The Guardian's title is a bit misleading I would say.
"[A UN spojesperson] can confirm that he is retiring today. He informed the UN in March 2023 of his upcoming retirement, which takes effect tomorrow. The views in his letter made public today are his personal views.”
So he steps down because he is retiring, not because of the genocide.
You are correct. He has served the UN since 1992 and he did not step down for Yemen or any genocide. It is just his retirement letter.
Also this is mentioned in the article:
He was criticised for posting support of the boycott, divest, sanctions (BDS) movement and accusing Israel of apartheid – an accusation which he repeated in his retirement letter.
Mokhiber said he had not been made aware of the review.
He said: “Israel lobby groups regularly harass and complain about UN officials who speak out on Israeli violations, but the UN is used to this tactic, so I would be surprised if any such ‘complaint’ went anywhere.
[...]
After the death of the Palestinian-American journalist Shireen Abu Akleh, who was almost certainly fatally shot by an Israeli sniper, Mokhiber posted on X, formerly known as Twitter, that Israel was “whitewashing the cold blooded murder of its own citizen”.

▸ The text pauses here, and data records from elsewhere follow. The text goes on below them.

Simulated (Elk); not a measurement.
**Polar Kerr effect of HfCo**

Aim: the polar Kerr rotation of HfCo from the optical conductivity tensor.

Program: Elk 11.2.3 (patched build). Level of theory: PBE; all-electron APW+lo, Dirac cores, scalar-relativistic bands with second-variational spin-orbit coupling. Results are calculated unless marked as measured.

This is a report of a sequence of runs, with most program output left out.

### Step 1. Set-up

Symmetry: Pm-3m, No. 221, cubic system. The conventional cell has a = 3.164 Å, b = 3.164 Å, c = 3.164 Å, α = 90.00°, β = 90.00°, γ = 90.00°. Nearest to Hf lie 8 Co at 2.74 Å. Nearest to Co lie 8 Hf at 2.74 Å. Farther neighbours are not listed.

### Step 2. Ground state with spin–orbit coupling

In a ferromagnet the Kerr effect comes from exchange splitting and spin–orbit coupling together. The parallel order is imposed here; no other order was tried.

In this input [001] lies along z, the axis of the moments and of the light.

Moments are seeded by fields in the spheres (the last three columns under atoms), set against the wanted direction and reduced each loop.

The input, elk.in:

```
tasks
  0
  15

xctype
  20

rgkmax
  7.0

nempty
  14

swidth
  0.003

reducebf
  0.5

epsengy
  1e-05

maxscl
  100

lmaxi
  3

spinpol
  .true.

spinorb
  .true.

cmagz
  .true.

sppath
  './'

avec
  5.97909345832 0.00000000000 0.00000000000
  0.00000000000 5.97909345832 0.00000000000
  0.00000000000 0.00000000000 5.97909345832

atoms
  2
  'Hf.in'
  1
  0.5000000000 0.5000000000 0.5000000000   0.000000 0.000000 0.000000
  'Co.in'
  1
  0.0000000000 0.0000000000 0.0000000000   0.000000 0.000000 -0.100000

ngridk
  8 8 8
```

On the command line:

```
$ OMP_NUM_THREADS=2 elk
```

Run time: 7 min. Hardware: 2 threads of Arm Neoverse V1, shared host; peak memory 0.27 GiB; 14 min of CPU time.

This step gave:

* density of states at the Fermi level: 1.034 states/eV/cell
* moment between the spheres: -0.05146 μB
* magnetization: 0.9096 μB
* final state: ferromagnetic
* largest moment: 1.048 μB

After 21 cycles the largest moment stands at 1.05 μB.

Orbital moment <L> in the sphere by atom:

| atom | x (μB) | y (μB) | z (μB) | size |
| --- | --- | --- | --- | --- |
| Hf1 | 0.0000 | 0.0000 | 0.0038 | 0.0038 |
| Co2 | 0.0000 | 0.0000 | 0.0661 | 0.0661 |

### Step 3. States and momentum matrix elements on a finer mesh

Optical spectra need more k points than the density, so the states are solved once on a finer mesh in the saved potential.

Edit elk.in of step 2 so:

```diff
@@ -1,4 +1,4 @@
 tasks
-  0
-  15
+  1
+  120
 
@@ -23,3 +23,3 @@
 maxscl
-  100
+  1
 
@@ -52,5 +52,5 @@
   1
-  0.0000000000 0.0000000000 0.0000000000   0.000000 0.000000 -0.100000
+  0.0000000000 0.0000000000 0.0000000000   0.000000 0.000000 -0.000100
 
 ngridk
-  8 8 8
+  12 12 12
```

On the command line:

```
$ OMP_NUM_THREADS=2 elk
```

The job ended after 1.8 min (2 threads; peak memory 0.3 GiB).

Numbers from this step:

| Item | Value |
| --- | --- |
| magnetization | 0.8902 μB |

The post continued: “No accountability. Just an official cover-up. A pattern of supporting #impunity that goes back 75 years and includes covering up war crimes, crimes against humanity, ethnic cleansing, apartheid & state terrorism.”
We'll come up with a new word for bombing thousands of children! Not "genocide". Too icky. We'll call it something friendly. Like Public Cleansing. Or Forced Relocation.